I know we’re all putting on our oxygen masks every day. We’re breathing molecules from other hemispheres on this itty-bitty planet. I know I’m eating Annie’s mac & cheese with a can of tuna mixed in for dinner, and that I get to go put clean sheets on my bed after this and remember childbirth yes, like it was yesterday, and that there is so much new grey in my hair, especially around my temples, and some days it’s all I can do not to smoke ’em if you got ’em but I don’t got ’em because it’s rather nice, this breathing situation without tanks or masks or other such appendages. I know this will blow over, over and out, mark my words and Roger that, it doesn’t matter.

It does not matter.

But just for a minute it did, it does, and I need to allow myself this moment. This anger.

The thing is, I’ve never fit with the establishment — whatever that may mean. I got an MFA but then became a Hillel director, then a life coach and a career counselor. I got married and had babies and wondered for years: Am I still a writer if I’m not actually writing? I knew the answer was yes; it felt similar to a non-practicing Jew still being Jewish. But that “yes” didn’t stop me from wondering and wanting so much to not only know I was a writer, but to interface with the world as a writer. To reach people with my words. To connect deeply through my writing. This was my dream, and it still is.
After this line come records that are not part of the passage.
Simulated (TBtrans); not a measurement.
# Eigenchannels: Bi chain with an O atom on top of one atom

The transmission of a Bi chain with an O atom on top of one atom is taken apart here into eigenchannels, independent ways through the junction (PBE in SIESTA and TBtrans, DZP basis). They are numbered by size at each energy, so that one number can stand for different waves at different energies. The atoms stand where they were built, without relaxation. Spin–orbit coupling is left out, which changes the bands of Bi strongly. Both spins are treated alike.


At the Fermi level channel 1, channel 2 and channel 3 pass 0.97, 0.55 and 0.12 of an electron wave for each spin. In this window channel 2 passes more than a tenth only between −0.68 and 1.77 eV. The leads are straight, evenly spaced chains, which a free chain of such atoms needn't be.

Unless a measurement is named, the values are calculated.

I remember when Aviva was a baby and I’d go out alone, just to be with myself. I always brought a journal, and I’d sit by the lake or in a coffeeshop and write. I wrote fundraising appeal letters and bylaws and student group descriptions and eventually brochure and website copy for my fledgling business. But I still wasn’t a writer who was writing; I was writer who was trying to make a living doing other things that used other skills, and writing was a skill but in that context, not a soul.

Blogging started to change all of that, and a couple of times lately in conversations with people in my writing groups, the topic of practice has come up. Practice not only in the sense of writing practice, but the parallel practice of “putting it out there.” Of not knowing whether or where or with whom or how your words will land. Of learning not to look at, or at least not get snagged by, “seen by” stats or likes or comments as a measure of your writing’s value. Or your own value. Of knowing that silence does not equal judgment. Silence could equal busy people caught up in their own lives and stories and minds and responsibilities; silence could equal awe; silence could equal nobody saw. Silence does not matter. Silence is a gift. It gives us back ourselves.

When faced with rejection, with silence, I get to sit here with myself. At the kitchen table where I so often ramble and write. At the juncture between an inhale and an exhale, that plateau where I can choose to hold my breath in and in and in — now it becomes a game, like when we were kids — until I can’t hold it any longer and I allow the release through my nostrils. It’s then that some tears come, as if on cue.

There is room for you, the breath seems to be saying to the tears. There is room for rejection. There is room for anger. There is room for appreciation. There is room for resilience and rage and connection and moonwalking and silence. There is room for change. The only thing there isn’t room for at the inn is shame. We’ve had enough of that, haven’t we?

“We encourage you to submit your work again.”

I think I may, I think I might, I think I might not, I think for tonight it really doesn’t matter. I think I am lucky to be alive, full belly and rip-roaring heart and green speckled eyes and a wife who loves me and gorgeous growing-up kids and people who trust me with their stories.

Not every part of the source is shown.